We all know that the ski industry directs dollars and attention to the younger part of the market. Should executives be directing some of their budgets to older skiers, and, if so, why?

For starters, no one controls more assets in the U.S. than the population over 55. Seniors have money and are willing to spend it for a good return on investment, like a great ski experience. The focus on youth backfires in many significant ways, most importantly in diminishing on-slope safety for all. Also, catering to the youth market entails assigning a good chunk of the mountain to terrain parks (absurd on most big mountains, which ARE terrain parks) which works out fine on mountains like Mammoth that can accommodate the needed space and remove it from the basic traffic pattern. At other areas they can be at once obtrusive and largely unoccupied.

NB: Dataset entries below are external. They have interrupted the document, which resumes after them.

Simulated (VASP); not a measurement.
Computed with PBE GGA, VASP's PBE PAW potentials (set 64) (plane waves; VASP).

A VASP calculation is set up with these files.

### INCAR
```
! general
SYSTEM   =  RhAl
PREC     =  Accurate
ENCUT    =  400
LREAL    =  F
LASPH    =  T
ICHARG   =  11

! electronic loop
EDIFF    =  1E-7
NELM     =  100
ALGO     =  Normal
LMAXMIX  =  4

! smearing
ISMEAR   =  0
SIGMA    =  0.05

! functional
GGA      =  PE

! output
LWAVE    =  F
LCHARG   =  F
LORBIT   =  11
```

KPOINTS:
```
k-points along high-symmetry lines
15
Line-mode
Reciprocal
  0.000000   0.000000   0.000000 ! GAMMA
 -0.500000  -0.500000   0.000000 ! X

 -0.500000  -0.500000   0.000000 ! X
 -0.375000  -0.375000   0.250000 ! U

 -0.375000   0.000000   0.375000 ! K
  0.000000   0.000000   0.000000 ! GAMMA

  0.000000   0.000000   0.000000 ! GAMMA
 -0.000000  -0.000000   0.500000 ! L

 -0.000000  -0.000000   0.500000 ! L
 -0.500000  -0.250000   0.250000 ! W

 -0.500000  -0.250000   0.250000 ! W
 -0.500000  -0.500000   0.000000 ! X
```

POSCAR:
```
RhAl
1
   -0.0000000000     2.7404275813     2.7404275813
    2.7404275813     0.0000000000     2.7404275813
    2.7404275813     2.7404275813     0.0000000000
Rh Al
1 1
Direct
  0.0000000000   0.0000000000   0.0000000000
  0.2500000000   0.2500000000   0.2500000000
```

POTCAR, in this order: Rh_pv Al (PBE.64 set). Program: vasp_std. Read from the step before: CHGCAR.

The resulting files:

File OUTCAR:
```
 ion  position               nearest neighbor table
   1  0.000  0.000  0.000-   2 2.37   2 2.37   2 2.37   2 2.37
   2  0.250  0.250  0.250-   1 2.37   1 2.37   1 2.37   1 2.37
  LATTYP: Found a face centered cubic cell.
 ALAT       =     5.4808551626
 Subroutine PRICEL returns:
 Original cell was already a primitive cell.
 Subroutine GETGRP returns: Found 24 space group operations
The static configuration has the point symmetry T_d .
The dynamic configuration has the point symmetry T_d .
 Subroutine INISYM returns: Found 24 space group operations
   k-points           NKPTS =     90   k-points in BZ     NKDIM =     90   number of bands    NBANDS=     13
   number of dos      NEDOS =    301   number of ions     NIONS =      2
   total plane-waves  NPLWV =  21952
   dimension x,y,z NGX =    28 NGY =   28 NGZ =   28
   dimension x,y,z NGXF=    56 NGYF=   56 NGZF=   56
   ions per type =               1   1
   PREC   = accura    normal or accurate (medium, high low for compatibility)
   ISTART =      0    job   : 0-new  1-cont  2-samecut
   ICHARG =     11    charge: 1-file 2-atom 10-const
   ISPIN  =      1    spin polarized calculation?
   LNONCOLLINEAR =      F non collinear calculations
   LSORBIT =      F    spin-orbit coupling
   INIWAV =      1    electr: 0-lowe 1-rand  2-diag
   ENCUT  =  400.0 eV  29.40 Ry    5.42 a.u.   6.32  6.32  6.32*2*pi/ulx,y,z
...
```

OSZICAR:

I don’t think I’m revealing any secrets when I observe that seniors are influenced by their past. They came of age when skiing was more accessible and less expensive. While they can’t continue to live in that world, they are still grounded in it. Point being, they’re committed to the sport, not just peripherally associated with it, as is often the case with America’s youth.

Any other closing nuggets of wisdom?

If you’re skiing in boots that hurt, stop. If you struggle to put your boots on, stop. If your skis seem to make every run a battle, stop.

Don’t stop skiing, for heaven’s sake, but stop putting up with the handicaps that come with lousy boot fits, cold boots and poorly maintained equipment. Yes, it will cost something to address these issues, but wouldn’t it be worth a few shillings to ski free from pain and in better control?

10 Comments

  1. I am a loyal Real Skiers subscriber. It is a great resource. Jackson is so knowledgable and passionate about the sport. I wonder what his thoughts are regarding ski length for seniors as well as appropriate conditioning for us.

    • Jackson Hogen says:

      Thanks for the kind words, Joe. Regarding ski lengths for seniors, keep three technical matters in mind: 1) depending on when you bought your last pair of skis, your next pair of skis will be shorter than what you may currently own, just because the market has shortened skis overall; 2) modern skis tend to have considerably less swing weight as an effort has been made to lighten extremities and 3) modern rockered baselines effectively shorten the running surface. Re conditioning: stretch every chance you get!

  2. Nice interview. I’m with Jackson. The biggest safety issue for older skiers is getting hit by wannabe “extreme” skiers blasting down intermediate or even beginner terrain. The last one who hit me asserted that I had skied into his “line”, 200 yds from the lift station!

  3. Jackson Hogen says:

    The safest route to collision avoidance is a 360 degree sphere of awareness. Once set in motion, every skier is potentially “in the line” of another. There is never a more important time to be totally present.

  4. Fred Behringer says:

    This all on point. I get the health care analogy. At 71, I take my Aleve, I stretch, and I train. I did my first skiing at Dartmouth for freshman PE .

  5. Paul England says:

    Hi Jackson – I love your comparison of corporate-run ski areas to health insurance companies running our health care system – well said! Just like the health insurance companies limiting our choices and at the same time charging huge amounts of money, we are paying $100 plus for lift tickets to a ski area with a base “village” that resembles a shopping mall. Kinda stinks. At least the mountains can’t be corporatized.

    • Peter McCarville says:

      Just you wait. The National Parks are slipping to corporate America in this 100th anniversary year (google the debate).

  6. Hi Jackson,
    Good stuff. It’s been a long time since we skied together at the Atomic intro at Sun Valley and both went home with 209 cm GS models. They are against the wall in my basement office where I still write my ski columns. My GS skis these days are 175 and 180 but I don’t need the Aleve even though I’m pushing 80. Keep em pointed down.
    All the best,
    Dave Irons

  7. Jackson, Thanks for your kind words about the Volant Chubb!!!
    “Every wide and wonderful….my signature ski 🙂
    “What do you do when you have 100 sq miles of Virgin Powder? Stick your Chubb in it!”